That list of examples brings us a long way from the mentality that attributes a strange noise to a ghost. However, it doesn't leap any great divides. It just traces, in a hopscotch manner, the development of confirmation bias from a blunt instrument to a scalpel. In modern society, a priori precepts are constantly slicing up the collective brain, and the scope of admissible ones is no more governed by reason than by religion. The Atlantic's Conor Friedersdorf, in his "Up for Debate" newsletter of February 22, 2023, calls attention to a valuable commentary on this state of affairs. It comes from Brink Lindsey, author of The Permanent Problem on Substack, who perceives the negative consequences of abandoning organized religions although he has never subscribed to one himself. After noting how religious observance is declining across the Western world, Lindsey writes,

Most people who have fallen away from organized religious life remain exuberantly credulous: as G. K. Chesterton put it, "When men choose not to believe in God, they do not thereafter believe in nothing, they then become capable of believing in anything." More than four in ten Americans believe that ghosts and demons exist and that psychics are real; a third believe in reincarnation; nearly 30 percent believe in astrology. In Europe, the churches may be empty, but comfortable majorities continue to profess faith in God or some higher power.

So the sunny view of organized religion's retreat as humanity's intellectual advance really can't be sustained. We are not seeing the decline of supernaturalism so much as its privatization or atomization. Belief in the fantastic has escaped from its traditional repositories, where it served to bind us into communities founded on a shared sense of the sacred, and now exists as a disconnected jumble, accessible as a purely individual consumer choice to guide one's personal search for meaning. What the sociologist Peter Berger called the "sacred canopy" has shattered and fallen to earth; we pick up shards here or there, on our own or in small groups, and whatever we manage to build with them is necessarily more fleeting and less inclusive than what we experienced before.

Lindsey's focus is on patent superstition, but the procrustean beds of ideology serve the same purpose for intellectuals. Though dogmatically anti-religious people hate hearing their organized materialism referred to as a form of religion, let alone "the superstition of the 20th century," as Octavio Paz felt compelled to describe what Marxism had become, the characteristics are present there and in political orthodoxies more generally: revealed truth, unimpeachable authority, doctrine and heresy, insiders who have seen the light and outsiders who have not. Whether one tends to adhere to a traditional religion or to a modern substitute, there's a certain level at which one must either reserve the right to do some free thinking or settle down to a life of docile credulity.

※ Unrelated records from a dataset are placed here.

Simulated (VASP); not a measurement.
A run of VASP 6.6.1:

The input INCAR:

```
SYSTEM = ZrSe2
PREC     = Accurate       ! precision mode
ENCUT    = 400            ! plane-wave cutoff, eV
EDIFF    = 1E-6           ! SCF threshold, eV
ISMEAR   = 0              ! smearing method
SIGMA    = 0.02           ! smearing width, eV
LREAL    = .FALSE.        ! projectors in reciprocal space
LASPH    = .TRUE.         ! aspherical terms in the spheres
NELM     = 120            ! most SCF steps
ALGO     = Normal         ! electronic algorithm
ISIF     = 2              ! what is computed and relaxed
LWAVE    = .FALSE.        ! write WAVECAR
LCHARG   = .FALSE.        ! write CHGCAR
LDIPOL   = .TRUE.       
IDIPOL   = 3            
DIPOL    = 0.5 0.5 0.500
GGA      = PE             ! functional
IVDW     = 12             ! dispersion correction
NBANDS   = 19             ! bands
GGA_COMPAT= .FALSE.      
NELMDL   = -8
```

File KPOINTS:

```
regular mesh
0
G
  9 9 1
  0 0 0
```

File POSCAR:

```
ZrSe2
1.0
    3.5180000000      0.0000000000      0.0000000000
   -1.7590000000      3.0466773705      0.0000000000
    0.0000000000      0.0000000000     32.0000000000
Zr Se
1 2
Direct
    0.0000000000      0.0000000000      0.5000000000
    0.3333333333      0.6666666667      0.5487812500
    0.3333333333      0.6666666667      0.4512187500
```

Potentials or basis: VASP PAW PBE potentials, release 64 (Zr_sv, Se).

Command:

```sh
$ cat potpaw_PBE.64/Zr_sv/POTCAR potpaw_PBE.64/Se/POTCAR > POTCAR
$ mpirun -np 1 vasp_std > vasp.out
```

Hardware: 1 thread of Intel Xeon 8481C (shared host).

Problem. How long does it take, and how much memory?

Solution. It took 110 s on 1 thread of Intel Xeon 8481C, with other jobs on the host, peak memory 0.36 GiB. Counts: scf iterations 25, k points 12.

Our bird continues to puzzle us. It sometimes moves around the corner of the house to a rose bush in front, from which it can watch us eat while it makes its ascents against the nearest window. Strange. When we're in the bedroom, it comes to the peach tree and jumps up and down. When we're in the living-dining-kitchen space, it comes to the rose bush and jumps up and down. You'd almost think it was trying to tell us something. Mind you, if I could find a rational alternative to the reincarnation thesis, I'd prefer it.